John says, “Those of us who hunt and fish, we like the finest fiberglass rods we can buy.  A lot of us feel that someday we’re going to have a $250 or $350 bamboo rod.  Even though we know that fiberglass is better, we still want that fine, beautiful seven-and-one-half-foot fly rod.
“We want the finest over and under we can buy with that beautiful piece of burl walnut in it.
“And you know, it doesn’t matter about your station in life if you have a feeling and interest in the outdoors you sort of want some of the better things, some of the finer things that go with it.  You know, you make your choice.

“People who don’t normally, or can’t normally, buy Browning guns and Orvis bamboo rods, have them.  Maybe they’ve given up some other things to do it.  But they know what good is in terms of quality and value and beauty in what they’re buying.

“And I think that in buying a dog, at least in Brittanys, buying a dual dog, one that has the ability to win on the bench as well as hunt in the field, you’re getting that special quality of a beautiful looking specimen of the breed.  And I think that if more people realized they’re getting something more than just some old hunting dog with a nose, they’d have a lot better pride, not only in the hunting that they’re doing, but in the dog that they own.”

And thus is revealed John’s Holy Grail.  The crusade he champions, the goal he seeks, is to raise and train bench champion Brittanys and then take them hunting.

I’ve heard dog men say, “I don’t give a damn if he’s colored green and got three heads.  That don’t matter.  Can he find birds?”

What they’re saying is, “Beauty is as beauty does.”  John says, “No! Beauty is as beauty looks to the eye, then as beauty does.”

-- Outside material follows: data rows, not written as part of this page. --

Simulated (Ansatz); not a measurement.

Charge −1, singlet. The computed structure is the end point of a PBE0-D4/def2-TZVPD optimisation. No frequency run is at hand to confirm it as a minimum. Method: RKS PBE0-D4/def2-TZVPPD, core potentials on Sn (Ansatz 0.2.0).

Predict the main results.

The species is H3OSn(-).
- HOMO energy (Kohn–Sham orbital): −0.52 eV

John wants to put a dog out front that looks as good as it works and works as good as an Orvis bamboo rod or a Browning Superposes shotgun does.

Through correspondence, John had complained to me about the trend in American dog breeding.  He’d written me that indiscriminate breeding – puppy mill operations – are turning out dogs inimical to the future of the breed.  Now in his own words he explains, “People’ll take two registered dogs from anywhere and anybody and just try to make puppies and sell them as registered dogs.  Sometimes they’re good and sometimes these people are intentionally breeding bad dogs.

“For example, there are dogs that are champions today, either in the field or on the bench, or in some cases dual, who have rather bad cases of hip dysplasia.  And yet these dogs are bred and the people are advertising the males at stud.  And they know these dogs have hip dysplasia.  And yet they go right on offering the dog at stud and breeding the dog and perpetuating bad hips.”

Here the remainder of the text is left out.